The Swedish Section of the International Association for Philosophy of Law and Social Philosophy
Christian Dahlman is Professor of jurisprudence at Lund University where he researches legal evidence assessment, argumentation and decision making. He received a LL.D. from the same university in 2000 after having successfully defended his dissertation Konkurrerande culpateorier [Competing Theories of Negligence] on the three definitions of ‘negligence’ in tort law, how they are applied and how conflicts between them can be resolved. He is the former President of the Swedish section of IVR.

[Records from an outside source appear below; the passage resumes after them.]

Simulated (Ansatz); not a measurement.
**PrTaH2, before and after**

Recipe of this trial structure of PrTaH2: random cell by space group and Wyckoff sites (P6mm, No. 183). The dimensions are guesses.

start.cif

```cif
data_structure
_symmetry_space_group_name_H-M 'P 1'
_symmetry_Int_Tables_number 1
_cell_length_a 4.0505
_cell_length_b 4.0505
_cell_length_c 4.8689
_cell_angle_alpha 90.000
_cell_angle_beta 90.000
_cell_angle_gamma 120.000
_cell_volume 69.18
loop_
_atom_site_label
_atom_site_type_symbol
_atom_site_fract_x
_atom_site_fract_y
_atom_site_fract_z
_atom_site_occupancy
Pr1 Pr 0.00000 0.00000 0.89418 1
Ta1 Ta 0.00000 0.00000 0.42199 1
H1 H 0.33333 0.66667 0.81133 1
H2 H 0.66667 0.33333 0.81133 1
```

At Lund University Dahlman heads the cross disciplinary research group Law, Evidence and Cognition (LEVIC). LEVIC is a collaboration between the Faculty of Law, the Department of Philosophy and the Department of Psychology, and the group investigates how different kinds of evidence are assessed in the courts. His latest publications include the articles “The Felony Fallacy” (Law, Probability and Risk, 2015), “Prototype Effect and the Persuasiveness of Generalizations” (Review of Philosophy and Psychology, 2015, co-authored), “Robust Trust in Expert Testimony” (Humana.Mente, 2015, co-authored), “Om oacceptabla generaliseringar i bevisvärdering” [“On Unacceptable Generalizations in Evidence Assessment”] (Tidsskrift for Rettsvitenskap, to be published in 2015) and the anthology Argument Types and Fallacies in Legal Argumentation (Springer, 2015, co-edited).